Close up Hands Tea x

Sit a bit and hear some observational stories I’ve been steeping.

Hell hath no fury like a woman in the desert

It’s hot.  The cheerful blinking display on the bank building in the center of my town calmly let everyone who drove by today know that temperatures reached 109 degrees.  Stinkin’ little LED is red for a reason.  With the pavement all undulating, heat-wavy in front of me, all I could hear in my head is the Wicked Witch of the West crying about how she’s melting.  Well, of course she is – she lives in the west.  People never really specified to me growing up, but I’m pretty sure her official coordinates were southwesterly.  We’re all melting over here, lady.  Stop your whining.

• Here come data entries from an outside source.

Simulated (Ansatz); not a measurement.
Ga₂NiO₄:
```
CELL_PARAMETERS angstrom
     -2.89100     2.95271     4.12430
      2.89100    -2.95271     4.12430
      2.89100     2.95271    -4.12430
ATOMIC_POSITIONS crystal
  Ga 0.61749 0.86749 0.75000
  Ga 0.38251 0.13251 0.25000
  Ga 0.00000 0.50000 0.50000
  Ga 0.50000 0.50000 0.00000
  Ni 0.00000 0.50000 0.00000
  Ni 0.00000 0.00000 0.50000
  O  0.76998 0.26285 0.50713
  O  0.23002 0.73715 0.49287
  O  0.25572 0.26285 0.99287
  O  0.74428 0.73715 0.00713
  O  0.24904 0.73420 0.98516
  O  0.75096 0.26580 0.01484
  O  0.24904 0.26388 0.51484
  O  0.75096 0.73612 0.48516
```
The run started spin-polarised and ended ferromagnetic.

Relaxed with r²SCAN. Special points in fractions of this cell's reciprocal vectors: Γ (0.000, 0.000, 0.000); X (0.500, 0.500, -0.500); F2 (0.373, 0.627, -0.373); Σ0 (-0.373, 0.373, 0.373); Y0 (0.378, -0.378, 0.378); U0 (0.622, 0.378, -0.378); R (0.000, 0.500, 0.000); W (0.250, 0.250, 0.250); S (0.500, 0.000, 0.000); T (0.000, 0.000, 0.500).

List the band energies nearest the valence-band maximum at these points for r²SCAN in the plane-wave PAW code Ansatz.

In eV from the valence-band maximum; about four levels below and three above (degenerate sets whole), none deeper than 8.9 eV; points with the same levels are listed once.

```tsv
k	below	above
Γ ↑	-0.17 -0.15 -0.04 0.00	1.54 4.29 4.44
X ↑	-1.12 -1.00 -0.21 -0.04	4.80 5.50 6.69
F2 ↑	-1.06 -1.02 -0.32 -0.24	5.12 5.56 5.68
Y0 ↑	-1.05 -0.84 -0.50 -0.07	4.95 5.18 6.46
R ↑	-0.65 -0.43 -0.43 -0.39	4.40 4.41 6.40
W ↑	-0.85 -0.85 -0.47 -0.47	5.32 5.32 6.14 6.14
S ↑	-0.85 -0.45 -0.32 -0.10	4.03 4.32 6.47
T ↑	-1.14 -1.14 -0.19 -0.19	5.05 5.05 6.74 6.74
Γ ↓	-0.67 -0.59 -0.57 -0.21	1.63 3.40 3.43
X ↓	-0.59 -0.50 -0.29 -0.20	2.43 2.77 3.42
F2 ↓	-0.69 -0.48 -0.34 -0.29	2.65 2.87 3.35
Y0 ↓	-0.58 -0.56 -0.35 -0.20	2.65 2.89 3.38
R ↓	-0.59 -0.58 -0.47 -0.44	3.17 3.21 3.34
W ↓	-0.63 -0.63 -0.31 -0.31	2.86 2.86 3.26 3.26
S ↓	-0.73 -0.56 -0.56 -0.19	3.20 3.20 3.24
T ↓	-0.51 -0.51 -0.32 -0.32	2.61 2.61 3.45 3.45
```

Poor woman.  But I know the reason her sister is so perky, fresh and good-natured… the woman lives in the north where the temperature is at least 30 degrees cooler than here.  Even when you northern folks talk about “hot”, I have to chuckle to myself (I’m alone a lot.  I do that often anyway).  Most places 30 miles north of here complain about 85 degrees being a scorcher worthy of water cooler conversation.  Well, I’m sure it is up there where the trees are still green mid-July!  We can’t even get the birds to hang out in what’s left of our foliage here in the desert.  There’s not a peep outside, except the sizzle of the driveway where my car’s air-conditioning condensation has dripped down.


The other summer time benefit non-desert folks have going for them is that their “heat waves” are just that: momentary waves, where the heat rolls in and out over the course of the summer months.  Here in the high desert of Southern California, the heat comes in like an unpleasant, ill-tempered, elderly aunt that you just have to tolerate because she won’t go away.  She might be mean and full of hot air, but every now and then she provides you with an evening that makes you smile (you know, that occasional evening barbecue where your skin is warm, the drinks are cold and for a moment you’re dazzled by the event, overall) – the old lady comes through now and then.


Personally, I like winter best.  You will never hear me whimpering when the desert air drops to near-freezing in January.  In fact, I welcome it.  There is something to be said about the ability to add another layer of warmth when you’re feeling a chill, choosing from items as ingenious as silk underwear to wool gloves and whatnot.  And don’t even get me started about the healing benefits of a pot of hot tea.  There’s no relief from heat in the evil summer months – you can only remove so much clothing before there are laws against it and even so, no matter what, you’re still not cool or comfortable!


Even sleeping in the summer heat is a tortuous event worthy of the finest prison camps.  No wonder people are afraid of hell.  The concept of spending an eternity with unpleasant, evil people in a place where there’s no break from the belching, bowels of furnaces heating the place up to 120 degrees Fahrenheit and higher?  Lord, almighty.  Oh, and you know those people have to smell worse than a nasty package of roasting chicken past it’s due date – even the guys on the city bus get pretty rank once the temperature hits 100+.  Hell is hell on so many levels, besides the heat, it hurts my brain to think about.  Thank goodness there are books that give the answers to staying away from such a nasty fate!


I’m sorry to admit, but one of the first cool days we have around here is Halloween.  I realize there are those that find the holiday distasteful (subject matter and begging for sweet treats and all that), but where I live it’s one of the first days where the afternoon is miserably hot, but by nightfall the kids have to wear turtlenecks under their fairy costumes and jackets over their ghost and mummy gear.  Maybe that’s just a reminder to be thankful of our time here and mindful of a time yet to come.  Honestly, I’d rather be sitting in heaven with a parka and earmuffs, straining to hear the choir of angels singing, than sweating it out elsewhere with some handsome devil at my side whose antiperspirant will never be strong enough for temperatures over 95 degrees.  Heaven help me.